I want to use an on-camera TTL flash and off-camera manual flashes simultaneously. That is, when I press the shutter button, I want my main on-camera flash to fire using TTL and my off-camera manual flashes to fire at once with my main flash via a radio trigger.

Using the off-camera flashes in the optical slave mode is not an option because sometimes they might not be able to see my main flash.

I have (or will soon get) a Nikon D750, a Nikon SB-910 as my on-camera iTTL flash, four manual Yongnuo YN560 IV as my off-camera flashes, and a Yongnuo YN560-TX radio trigger to fire them. I also have four PocketWizard Plus III radio triggers that can be used instead of the YN560-TX, but I’d prefer the Yongnuo trigger.
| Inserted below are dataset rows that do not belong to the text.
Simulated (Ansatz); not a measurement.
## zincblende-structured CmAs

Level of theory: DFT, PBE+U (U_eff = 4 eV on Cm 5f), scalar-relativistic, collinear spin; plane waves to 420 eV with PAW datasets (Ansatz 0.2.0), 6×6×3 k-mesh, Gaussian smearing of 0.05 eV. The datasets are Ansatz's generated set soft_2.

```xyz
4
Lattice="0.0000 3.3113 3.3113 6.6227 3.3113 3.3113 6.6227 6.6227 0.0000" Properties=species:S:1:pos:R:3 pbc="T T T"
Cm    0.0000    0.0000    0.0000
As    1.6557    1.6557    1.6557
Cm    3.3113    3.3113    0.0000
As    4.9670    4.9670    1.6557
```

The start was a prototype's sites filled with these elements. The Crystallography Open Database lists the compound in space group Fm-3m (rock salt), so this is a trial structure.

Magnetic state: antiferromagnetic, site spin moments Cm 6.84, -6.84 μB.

What setup would you recommend? Perhaps there is a hotshoe splitter that would pass the iTTL signal unchanged to my on-camera SB-910 and also pass the main fire signal to the YN560-TX? Are there any other options?

2 Answers 2


The problem here is that the YN-560TX has no hotshoe; and the pass-through shoes on the RF-603/RF-603II, and RF-605 are not full TTL passthrough. The YN-622N does have full TTL passthrough, but won't trigger the YN-560IVs directly. So if you're sticking with the built-in radio receivers in the YN-560IVs, you have to stack triggers.

If you want to go this route, get a pair of YN-622Ns (or any other radio triggers with a full TTL passthrough hotshoe), stack your YN-560TX (or an RF-603II or RF-605) on a YN-622N acting as a receiver, and sandwich the other YN-622 to act as a transmitter/master between the SB-910 and the camera hotshoe. And then test how the delay caused by the stacking affects your sync speed.

  • Thank you! That could work for me. Do you know if it is be possible to replace the two YN-622N with a TTL cord in this setup? Are there any TTL cords with two hotshoes, one at the end of the cable and another right above the camera hotshoe, the latter having full TTL passthrough?
    – Till Ulen
    Mar 17, 2015 at 11:01
  • 1
    That would probably be better than the 622s, since the 622s may actually manipulate signal, while a cable would be passive pass-through. And all TTL cables have hotshoe/foot connections on both ends. The main issue is how long a cable do you need? Most are designed for flash brackets and aren't particularly long. Flashzebra.com sells long ones, or you could DIY a longer one with CAT5 or use a Pixel Componor.
    – inkista
    Mar 17, 2015 at 17:42
  • A regular TTL cord that has one male hotshoe connector on the camera end and one female hotshoe on the flash end won't do. I need a cable with one more female hotshoe above the camera hotshoe. That hotshoe must have full TTL passthrough. Then I would attach my on-camera flash to that hotshoe and the YN-560TX to the other end of the TTL cord. Thus the cord can be really short, the length doesn't matter. There are TTL cords that have two female hotshoes, but I have no idea whether they would work. bhphotovideo.com/c/product/1005408-REG/…
    – Till Ulen
    Mar 18, 2015 at 1:36
  • I'm also looking into using two Nikon AS-10 TTL adapters linked with a Nikon SC-26 TTL cord, but I don't know if that could work either.
    – Till Ulen
    Mar 18, 2015 at 1:38

This bracket comes with a cable that looks like it's got a pass-through for the hotshoe. Looks like you could mount your on-camera on this, put the pass-though cable directly on the camera, then the Yongnuo transmitter on top of that.

  • I don't think that particular cable has a pass-through hotshoe directly on top of the camera hotshoe. See the fourth product picture here: bhphotovideo.com/c/product/750438-REG/….
    – Till Ulen
    Mar 16, 2015 at 23:56
  • But I get your idea. Find a TTL cable that has two hotshoes (one on each end) and use a flash bracket. Thanks. That's a little too cumbersome, but it could work.